Mechanical Robustness

As the device was fabricated on a flexible PET substrate therefore its mechanical robustness was examined against several bending cycles by squeezing the PET substrate in forward and backward direction. An in-house designed bending machine was used for repeatable bendability test at desired curvatures. The device showed excellent mechanical strength against 1500 bending cycles without any considerable change in both resistive states at a fixed bending diameter of 10 mm as no considerable difference in the bi-stable resistive states was observed in Fig. 6(a). Inset of Fig. 6(a) illustrates the optical image of as fabricated device without bending. The resistance of both HRS and LRS was plotted against decreasing value of bending diameter ranging from 50 mm to 2 mm. Figure 6(b) shows the endurance of both resistive states i.e. HRS and LRS against several bending diameters exhibiting negligible deviation owing to the remarkable mechanical strength of these devices. Inset of Fig. 6(b) illustrates the optical image of as fabricated memory device in bend state. However bending beyond 2 mm caused the disintegration of electrodes that ruptured the path of electron flow resulting in open circuit. The formation of micro and major cracks with increasing bending diameter are shown in Fig. 6(c–e). These bendability test shows that MoS2-PVA based memory device is remarkably suitable to be used in flexible electronics.

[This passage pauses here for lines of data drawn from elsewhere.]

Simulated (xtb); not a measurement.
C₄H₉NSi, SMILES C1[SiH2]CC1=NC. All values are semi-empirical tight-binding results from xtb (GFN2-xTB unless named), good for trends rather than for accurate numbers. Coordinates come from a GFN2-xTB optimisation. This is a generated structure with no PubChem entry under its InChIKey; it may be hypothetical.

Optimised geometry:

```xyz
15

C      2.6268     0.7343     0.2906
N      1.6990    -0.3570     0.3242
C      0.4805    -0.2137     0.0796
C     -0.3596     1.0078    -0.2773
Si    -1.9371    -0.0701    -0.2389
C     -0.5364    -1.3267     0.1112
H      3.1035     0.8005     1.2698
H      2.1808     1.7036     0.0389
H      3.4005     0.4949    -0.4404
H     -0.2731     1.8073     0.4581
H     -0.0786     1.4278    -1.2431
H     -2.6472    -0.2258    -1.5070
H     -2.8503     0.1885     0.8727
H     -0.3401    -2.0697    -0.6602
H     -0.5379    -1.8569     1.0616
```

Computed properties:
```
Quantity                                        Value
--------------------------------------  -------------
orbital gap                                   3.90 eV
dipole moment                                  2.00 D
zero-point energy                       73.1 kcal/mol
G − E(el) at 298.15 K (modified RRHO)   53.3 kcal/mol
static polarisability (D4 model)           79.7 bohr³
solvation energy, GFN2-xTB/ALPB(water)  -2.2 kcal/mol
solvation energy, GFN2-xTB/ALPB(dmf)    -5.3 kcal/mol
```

Figure 6: Bendability measurements by using the in-house prepared bending machine showing the remarkable flexible properties of as prepared resistive switching device.
Figure 6

(a) Endurance curve showing HRS and LRS values for 1500 bending cycles at a fixed diameter value of 10 mm. (b) Endurance plot clearly showing very less deviation in HRS and LRS with changing values of bending diameters in the range of 30 mm to 2 mm. The device behaved like an open circuit at a bending diameter of 2 mm. Optical images of as top and bottom electrodes at different values of bending diameters. (c) Before bending. (d) Appearance of micro-cracks in bottom electrode. (e) Development of a major crack in the bottom electrode and completely broken top electrode at a bending diameter of 2 mm resulting in the open circuit of memory device.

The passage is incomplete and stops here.